Much Ado About St. Martin
Most people think of St. Martin/Sint Maarten—northernmost of the Leeward Islands—as being half-French, half-Dutch. But it’s also Creole, Caribbean and a hodgepodge of over 125 other nationalities. More importantly, it is an excellent jumping off point for a charter cruise replete with lovely sailing, blue bays, white sand beaches and high-end French shopping and cuisine.
Several charter companies have bases on the island, so you’ll have a wide variety of choices concerning fleets and take-off points. Horizon Yacht Charters has a base in Simpson Bay and The Moorings and Sunsail are in Oyster Bay, which straddles the border between the French and Dutch sides of the island. A dozen smaller charter companies like Any Way Marine in Marina Royale and VPM Best Sail in Anse Marcel surround the island.
If you sail with The Moorings, be sure to grab lunch at Captain Oliver’s Restaurant before your charter briefing. The food is outstanding and the open-air dining area overlooking the harbor entrance provides a great introduction to the area. The base recently opened an extra-wide fuel dock that doubles as a ferry terminal to shuttle passengers to and from the airport.
According to Moorings base manager Corrado Losi, you could spend an entire week exploring St. Martin and the nearby islands, never sail more than 21 miles in a day and never get bored. With a few extra days to spend, you could also sail over to Nevis and St. Kitts for even more beauty. Here are some tips to get started.
Whatever your itinerary, make sure it includes multiple nights around St. Martin, as the island has much to offer. From Oyster Pond travel north and anchor for lunch at Tintamarre, a quiet island with beautiful beaches. From there, sail west to Marigot, the capital of the French side, and explore the market, shops and dining in Marina Royal. The next day, do yourself a favor and rent a car. This will allow you to learn some island history at Fort Louis, windsurf on the flat waters of the nature preserve and maybe (if you’re feeling bold) zipline through the hills of Loterie Farm with its breathtaking panoramic views.

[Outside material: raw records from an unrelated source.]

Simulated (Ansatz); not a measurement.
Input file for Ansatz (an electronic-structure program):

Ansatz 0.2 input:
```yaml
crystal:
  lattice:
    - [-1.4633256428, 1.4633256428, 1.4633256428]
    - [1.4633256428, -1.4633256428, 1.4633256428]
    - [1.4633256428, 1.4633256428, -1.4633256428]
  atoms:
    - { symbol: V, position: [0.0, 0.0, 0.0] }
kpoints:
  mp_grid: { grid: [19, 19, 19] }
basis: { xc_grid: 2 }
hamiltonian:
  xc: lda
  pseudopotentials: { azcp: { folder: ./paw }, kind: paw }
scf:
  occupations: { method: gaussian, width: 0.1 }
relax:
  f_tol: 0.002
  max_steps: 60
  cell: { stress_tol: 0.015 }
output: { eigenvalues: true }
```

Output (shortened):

After that, sail north to Anguilla, round its western tip and beat to windward toward the anchorage at Road Bay. Anguilla is quite different from St. Martin. It’s British, for one thing. It’s also flat, sparsely populated and very Caribbean. Dinghy ashore to find No Fear tours. These guys will show you the top attractions: Little Bay for cliff jumping and bird-watching, Sandy Island for a rum drink under a coconut tree, Johnno’s for dinner and live music.
When you’re finished with Anguilla, sail back to St. Martin, because you’ve still got plenty to see. Grand Case, on the north side, is the self-proclaimed gastronomic capital of St. Martin, which is, itself, the self-proclaimed gastronomic capital of the entire region. This reputation, plus the general allure of living in the Caribbean, has attracted top-notch French chefs for years, resulting in a surplus of excellent French restaurants along the Boulevard de Grand Case. It’s hard to believe so many quality French restaurants can survive in such a small space, but they say that quantity breeds quality. After the mahi-mahi and profiteroles at La Villa on the Boulevard, I’d have to agree.
No trip to the French Caribbean is complete without a day on St. Barts, a high-end version of friendly St. Martin. The shopping and cuisine in Gustavia, the main town and harbor, rival that of a miniature Paris, with prices to match.
For a last quiet night aboard, anchor in lovely Anse Marcel, a hidden treasure on an island that can get quite busy with cruise ship tourists. This protected anchorage on the northern tip of French St. Martin is home to a tiny village at the base of towering hills. The entrance is extremely protected—so much so that in a hurricane, boats will come from far and wide to seek refuge there.
After that, it’s back to the charter base at Oyster Bay, unless, of course, you’re interested in that trip to St. Kitts and Nevis that Corrado was talking about. But that’s a story for another day.